Delegated Vote

Gerrymandering Rehabilitated

The Delegated Vote has a very different approach to the role of constituencies. The top two candidates are automatically given seats with different voting powers. 1 The remainder of the vote is dealt with by merging constituencies. This system allows us to retain constituencies, (essential for maintaining local representation) whilst allowing parties with a fraction of the national vote to gain representation.

Although this system uses constituencies, it is not bound by them. The universal value of the vote means that votes can move safely between constituencies. Candidates stand in more than one constituency and pool the vote between them. To gain a seat they need to have received enough votes to put them above the average of the bottom fifty constituency MPs but also below the average of the top fifty constituency MPs. The lower limit exists to ensure that although there is variation in the power of MPs, there is no difference between MPs elected by single constituencies or those elected by multiple ones. The upper limit is there to ensure that it is never to anyone’s advantage to concentrate more votes in fewer individuals. This can loosely be seen as Gerrymandering rehabilitated, instead of drawing boundaries to bury opposition parties as minorities parties can effectively draw their own constituency boundaries so their likely voters are inside without being able to exclude or bury the voters of other parties.
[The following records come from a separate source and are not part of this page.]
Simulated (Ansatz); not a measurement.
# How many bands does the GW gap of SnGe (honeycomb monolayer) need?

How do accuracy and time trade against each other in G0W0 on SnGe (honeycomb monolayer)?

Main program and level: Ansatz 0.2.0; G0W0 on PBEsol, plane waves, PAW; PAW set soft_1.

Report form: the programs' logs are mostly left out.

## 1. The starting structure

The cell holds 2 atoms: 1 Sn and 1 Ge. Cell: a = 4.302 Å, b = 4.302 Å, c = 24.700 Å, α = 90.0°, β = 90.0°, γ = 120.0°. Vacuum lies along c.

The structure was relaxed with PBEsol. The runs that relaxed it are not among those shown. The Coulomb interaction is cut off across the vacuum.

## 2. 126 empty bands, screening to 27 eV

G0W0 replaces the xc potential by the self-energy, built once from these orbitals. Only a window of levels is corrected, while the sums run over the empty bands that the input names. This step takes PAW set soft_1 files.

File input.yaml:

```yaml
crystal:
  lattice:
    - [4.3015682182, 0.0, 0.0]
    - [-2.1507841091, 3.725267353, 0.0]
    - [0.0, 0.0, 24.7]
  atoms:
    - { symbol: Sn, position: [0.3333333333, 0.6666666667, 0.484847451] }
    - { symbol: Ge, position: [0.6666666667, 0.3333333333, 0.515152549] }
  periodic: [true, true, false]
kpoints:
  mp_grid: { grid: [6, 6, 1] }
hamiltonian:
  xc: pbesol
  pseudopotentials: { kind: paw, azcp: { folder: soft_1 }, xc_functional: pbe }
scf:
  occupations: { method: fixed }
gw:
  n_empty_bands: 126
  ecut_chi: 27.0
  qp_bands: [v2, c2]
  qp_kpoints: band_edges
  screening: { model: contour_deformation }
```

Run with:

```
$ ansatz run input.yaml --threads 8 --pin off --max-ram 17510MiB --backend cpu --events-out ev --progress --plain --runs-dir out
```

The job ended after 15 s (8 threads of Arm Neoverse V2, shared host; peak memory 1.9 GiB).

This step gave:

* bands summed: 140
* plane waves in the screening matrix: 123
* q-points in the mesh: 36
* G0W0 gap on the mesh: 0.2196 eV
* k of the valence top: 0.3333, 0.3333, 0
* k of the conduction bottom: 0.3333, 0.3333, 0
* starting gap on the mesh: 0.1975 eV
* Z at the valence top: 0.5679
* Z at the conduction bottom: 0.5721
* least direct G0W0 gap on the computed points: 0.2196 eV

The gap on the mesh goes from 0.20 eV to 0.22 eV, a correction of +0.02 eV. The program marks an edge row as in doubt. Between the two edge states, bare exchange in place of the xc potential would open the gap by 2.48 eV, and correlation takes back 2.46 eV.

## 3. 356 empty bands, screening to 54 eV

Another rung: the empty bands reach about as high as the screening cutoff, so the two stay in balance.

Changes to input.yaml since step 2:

This is the aspect of the system that needs most development as it requires parties to take an active role in creating proportionality. This is a disadvantage it shares with other multi member systems, STV requires parties to create proportionality by standing the right amount of candidates in the constituency (too low and they risk not gaining all the votes they count, too high they risk loses votes in second preferences). However, whilst similar - the challenges faced here are undeniably harder as they require information gathering and action in a wider area.

The party must create a constituency for itself by merging existing constituencies until it has enough votes. As this must be done before the election so the candidate can be corrected named on the ballot, this relies on polling. However, this has added complexity as because the upper and lower bounds are set by the votes received by constituency MPs, they must try to hit between moving targets2.

For small parties this should be relatively straightforward, accumulating small amounts of votes in each constituency should allow for fairly predictable sizes. The main problem is for parties where it is unsure if they are a second or third place contender. This is the only point in the process that one party is concerned by the electoral placing of another as if more than two parties only stand in a single constituency, one party will lose out. To resolve this requires inter-party agreement where parties would agree which two parties stood as the single-constituency candidates. As this is likely to be problematic, it would make sense to deed the responsibility to an independent body. A new role of the Electoral Commission would be to conduct the polling to determine the location of potential votes and advise parties on placement of candidates. It could balance across the country which parties it placed into the single-constituency positions far more fairly than parties are likely to achieve on their own.

Using MPs with different voting powers lets us use constituencies of different sizes. Whilst most constituencies must be of roughly similar sizes for the upper and lower boundaries to have any meaning, we can create exceptions for constituencies that already have far less people than the average and whose sheer size makes further enlargement impractical3. Another possible use would be to create different groups of constituencies with different average sizes and upper and lower boundaries for multi-constituency candidates. This would allow for constituency sizes to be different in urban and rural areas for example. This would have the disadvantage of creating an urban/rural MP divide with more rural MPs (but with less power) and would prevent votes moving between the two groups. The lower population sizes DV requires in comparison to other multi-member systems should reduce the need to divide into different classes of constituency, but it remains a possible use of the system.

  1. This is a number open to variation; the goal is a large proportion of votes will be represented locally. At least two are required to give local choice, it may work better with more (but this would increase the size of constituencies). []
  2. I suspect these bounds will rarely change by enough that this is an issue and there will in reality be a rough range to aim for, but this is an area that needs to be investigated. Potentially the boundaries from the previous election could be used if it proved they changed too much between elections to be predicted. []
  3. These would not be counted when creating the upper and lower boundaries for multi-constituency candidates []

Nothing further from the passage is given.